11.2. Formal proceedings for the resolution of a dispute may not be commenced until the earlier of (i) the good faith determination by the appointed senior executives that resolution of the Dispute does not appear likely; or (ii) thirty (30) days following the date that the Dispute was first referred to the appointed senior executives. The provisions of paragraphs (i) and (ii) will not be construed to prevent a Party from instituting formal proceedings to the extent necessary to avoid the expiration of any applicable limitations period or to pursue equitable rights or injunctive remedies deemed reasonably necessary to protect its interests.
12.1. Adonis Administrator. The Customer agrees to appoint at least one administrator and a backup administrator that shall serve as Adonis’ primary contact for Maintenance and services (“Adonis Administrator”). The Customer agrees that these Adonis Administrators will complete the necessary training to comply with Adonis’ requirements for the Adonis Administrator designation. Adonis will rely on all oral and written orders and instructions
12.2. Amendments. The terms of the Agreement may only be amended by mutual written agreement of the Parties.
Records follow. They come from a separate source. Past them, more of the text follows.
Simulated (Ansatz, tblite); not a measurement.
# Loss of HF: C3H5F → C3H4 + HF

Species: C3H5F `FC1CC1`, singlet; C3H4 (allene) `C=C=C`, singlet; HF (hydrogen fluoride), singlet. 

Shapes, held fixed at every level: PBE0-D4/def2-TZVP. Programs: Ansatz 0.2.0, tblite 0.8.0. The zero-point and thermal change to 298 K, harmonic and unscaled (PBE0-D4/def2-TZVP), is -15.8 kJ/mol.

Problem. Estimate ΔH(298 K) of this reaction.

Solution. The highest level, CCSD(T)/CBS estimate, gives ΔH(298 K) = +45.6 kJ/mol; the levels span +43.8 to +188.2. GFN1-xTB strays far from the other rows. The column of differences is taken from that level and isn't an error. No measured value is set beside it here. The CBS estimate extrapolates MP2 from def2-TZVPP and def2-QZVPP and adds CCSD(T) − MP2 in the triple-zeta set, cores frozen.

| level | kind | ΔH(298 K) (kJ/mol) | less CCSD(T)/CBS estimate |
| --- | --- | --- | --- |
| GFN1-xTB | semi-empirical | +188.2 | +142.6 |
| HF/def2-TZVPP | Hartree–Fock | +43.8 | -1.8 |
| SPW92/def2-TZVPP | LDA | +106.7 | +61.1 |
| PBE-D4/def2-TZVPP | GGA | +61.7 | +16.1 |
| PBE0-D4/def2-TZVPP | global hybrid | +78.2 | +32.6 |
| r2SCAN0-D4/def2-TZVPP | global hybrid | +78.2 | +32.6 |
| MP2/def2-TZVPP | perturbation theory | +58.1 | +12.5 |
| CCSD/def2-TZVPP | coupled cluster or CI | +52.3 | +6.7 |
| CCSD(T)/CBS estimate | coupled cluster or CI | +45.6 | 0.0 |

12.3. Force Majeure. Except for payment obligations and Confidentiality obligations, neither Party will be liable for any action taken, or any failure to take any action required to be taken, as a result of circumstances beyond a Party’s control, including, without limitation, strike, lockout, any other failure, interruption or error not directly caused, or reasonably anticipated, by Adonis, or any reason which according to English law will be considered force majeure. To the extent the performance of this Agreement in whole or in part is prevented or is in any substantial way made difficult for reasons mentioned above, each party may in such case terminate this Agreement with one month's written notice of the force majeure situation makes it substantially burdensome for that party to perform its obligations under the terms of this Agreement.
12.4. Order of Precedence. Any conflict or inconsistency among or between the terms and conditions of the documents comprising the Agreement shall be resolved according to the following order of precedence, from the document with the greatest control to the least: (1) the Data Processing Agreement, (2) the Schedule; (3) the relevant Addendum; (4) this Master Agreement. Notwithstanding this Order of Precedence, a Customer issued purchase order shall have no force or effect whatsoever and shall not modify the terms of the documents indicated herein.
12.5. Independent Contractors. The Parties are independent contractors. This Agreement does not create a partnership, franchise, joint venture, agency, fiduciary or employment relationship between the Parties.
12.6. Data Processing. To the extent that Adonis is going to process personal data on behalf of the Customer, the Addendum for Data Processing Agreement shall be applicable.
12.7. Customer Data. Customer represents and warrants that (i) it has the right, including consent where required, to lawfully transfer to Adonis all Customer Data and any other data or information related to Customer’s access or use of an Adonis Product and Service, (ii) its use of the Adonis Products and Services shall at all times comply with applicable law, including, but not limited to, the European Union General Data Protection Regulation; (iii) it is responsible and liable for all activities that occur in user accounts, and (iv) it shall not misuse any Adonis Products and Services by sending spam or otherwise duplicative or unsolicited messages or store infringing, obscene, threatening, or otherwise unlawful material or material that violates third party privacy rights.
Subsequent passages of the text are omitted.